Lattice and Awning (1941) by Arthur Dove
Arthur Garfield Dove was an early American modernist recognized as the most radical of those in the circle of influential photographer and gallerist Alfred Stieglitz. A key player poised at the cusp of the American abstract movement, Dove based his paintings on natural forms and referred to his type of abstraction as “extraction”—that is, he extracted forms from a scene in nature.
“Dove was resolutely committed to abstraction throughout his career, and late works such as Lattice and Awning move toward pure abstraction, though he never completely broke the tie with the natural world,” said Jessica Todd Smith, Virginia Steele Scott Chief Curator of American Art at The Huntington. “This is a prime example that shows the artist at the pinnacle of his career.”
Lattice and Awning is composed of a lively interplay of yellow, green, and earth-toned shapes that appear to overlap as though they were woven, as a lattice might be, though the painting is unerringly flat. The work was exhibited publicly only twice, once in 1941 and again in 1945, both times at Stieglitz’s gallery in New York.
Though the Los Angeles County Museum of Art hosted a Dove retrospective in 1998, the acquisition by The Huntington makes it the first public collection in Los Angeles to own an example of the artist’s work.
Summer Fantasy (1924) by George Bellows
George Bellows is perhaps most famous for his gritty depictions of early 20th-century New York urban life, including the iconic boxing picture A Stag at Sharkey's (represented in The Huntington’s collections by the celebrated lithograph of the subject). But he was equally adept at portraits (represented at The Huntington by a painting of his half sister, Laura) and landscapes. “In fact,” said Salatino, “Bellows is one of the greatest landscape painters in the history of American art.”
Summer Fantasy is a dream-like landscape made in the year before the artist’s premature death at the age of 42. It depicts a verdant park scene of ladies with parasols and long flowing dresses, riders on cantering horses, and a golden sun brilliantly reflected in the surface of an idealized Hudson River. Rendered in the artist’s characteristic late style, the painting is a field of riotous, highly keyed color. Its design, though constructed according to a rigorous formal system, is lively and rhythmic.
“On a deeper level,” Salatino said, “the work may be interpreted as an allegory of life. Its imagery subtly moves from birth to maturity to death, all within the confines of a pleasant day’s outing in the park. Nevertheless, Summer Fantasy is ravishingly beautiful and life enhancing, ironically a work of remarkable optimism, given that it's one of Bellows’ last paintings.”
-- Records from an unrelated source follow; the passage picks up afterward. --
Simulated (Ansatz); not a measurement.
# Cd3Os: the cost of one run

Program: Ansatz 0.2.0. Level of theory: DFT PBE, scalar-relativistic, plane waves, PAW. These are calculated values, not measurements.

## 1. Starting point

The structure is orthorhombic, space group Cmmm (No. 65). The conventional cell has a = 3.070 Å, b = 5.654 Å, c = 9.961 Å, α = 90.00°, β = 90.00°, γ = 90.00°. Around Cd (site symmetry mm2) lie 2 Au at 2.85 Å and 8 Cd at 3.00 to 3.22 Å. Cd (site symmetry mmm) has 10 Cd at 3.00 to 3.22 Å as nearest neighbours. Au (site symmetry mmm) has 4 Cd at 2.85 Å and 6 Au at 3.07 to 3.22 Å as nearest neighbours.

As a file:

The picture’s balanced, almost classical, compositional structure, eccentric coloring, free brushwork, and dramatic contrasts of light and shade make it a masterpiece of the artist's final years according to Salatino. A work looking simultaneously back to the great traditions of Old Master painting and forward to the modernism that would define 20th-century American art, Summer Fantasy is, said Salatino, “a summation of the artist's tragically truncated career pointing to new and fascinating directions never fully realized.”